He said he was raised with a set of expectations familiar in the developed world: Study hard, learn a technical trade like architecture, and the path to a solid standard of living and a comfortable retirement would be set. In today’s Europe, he said, that narrative is urgently out of date. Some of his school classmates are narrowing their vision, settling on makeshift jobs like furniture repair. Others search the globe for a better foothold.
“You can find work in Portugal . . . but nothing that offers a career,” the 29-year-old said as he sipped juice in an open-air cafe in the shadow of Sao Paulo’s art museum. “It all happened very fast. I came over for two weeks. In two days I had settled on a job” and also enrolled in an MBA program.
After five years of slow growth or recession and an increasing sense of Europe’s limits, Lambuca is not alone. He and other young Portuguese professionals have begun turning to Brazil, a former Portuguese colony that shares the language, as a culturally familiar way to escape their home nation’s doldrums.

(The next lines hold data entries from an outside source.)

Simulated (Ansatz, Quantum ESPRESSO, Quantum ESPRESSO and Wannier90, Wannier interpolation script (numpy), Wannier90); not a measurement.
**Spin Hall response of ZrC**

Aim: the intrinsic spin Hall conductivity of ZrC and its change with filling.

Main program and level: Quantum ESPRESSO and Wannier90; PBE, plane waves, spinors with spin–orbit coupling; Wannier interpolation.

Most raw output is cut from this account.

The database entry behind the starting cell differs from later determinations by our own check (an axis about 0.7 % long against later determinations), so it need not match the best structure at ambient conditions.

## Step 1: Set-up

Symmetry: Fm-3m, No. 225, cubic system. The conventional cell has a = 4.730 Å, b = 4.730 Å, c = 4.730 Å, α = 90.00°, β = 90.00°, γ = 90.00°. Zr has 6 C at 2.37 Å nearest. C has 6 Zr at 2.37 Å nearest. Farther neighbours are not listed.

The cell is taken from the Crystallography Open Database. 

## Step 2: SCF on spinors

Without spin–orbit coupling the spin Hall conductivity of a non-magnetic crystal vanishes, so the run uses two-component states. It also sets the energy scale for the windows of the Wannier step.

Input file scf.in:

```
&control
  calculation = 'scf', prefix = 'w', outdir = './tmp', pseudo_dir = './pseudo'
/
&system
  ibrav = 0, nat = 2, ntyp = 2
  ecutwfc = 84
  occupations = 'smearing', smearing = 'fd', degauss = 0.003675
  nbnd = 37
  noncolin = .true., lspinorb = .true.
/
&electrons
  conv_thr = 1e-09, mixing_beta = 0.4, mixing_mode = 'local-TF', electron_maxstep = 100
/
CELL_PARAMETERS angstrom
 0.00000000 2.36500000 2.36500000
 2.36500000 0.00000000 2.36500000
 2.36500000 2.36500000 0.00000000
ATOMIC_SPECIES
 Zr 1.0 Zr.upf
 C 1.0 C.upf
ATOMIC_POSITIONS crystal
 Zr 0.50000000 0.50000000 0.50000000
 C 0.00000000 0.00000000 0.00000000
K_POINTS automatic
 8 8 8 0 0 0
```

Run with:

He and others recently interviewed in Brazil were not unemployed at home. They all spoke of internships, year-long work stints in other euro-zone countries, and other jobs they had held despite rising regional unemployment. But they were deeply disenchanted with the opportunities that Portugal, Spain or other European nations held for them to build their careers, and they felt the continent had become a dead end.
Exact statistics are unavailable. Data from the Brazilian Foreign Ministry show a sharp increase since 2010 in the number of work visas granted by Brazil’s consulates in Portugal. But several groups of possible Portuguese émigrés are not captured in that information, including those who get a visa from a Brazilian consulate in another country, and the probably large group who arrive on tourist visas but later switch their status after finding a job or enrolling in a college or university.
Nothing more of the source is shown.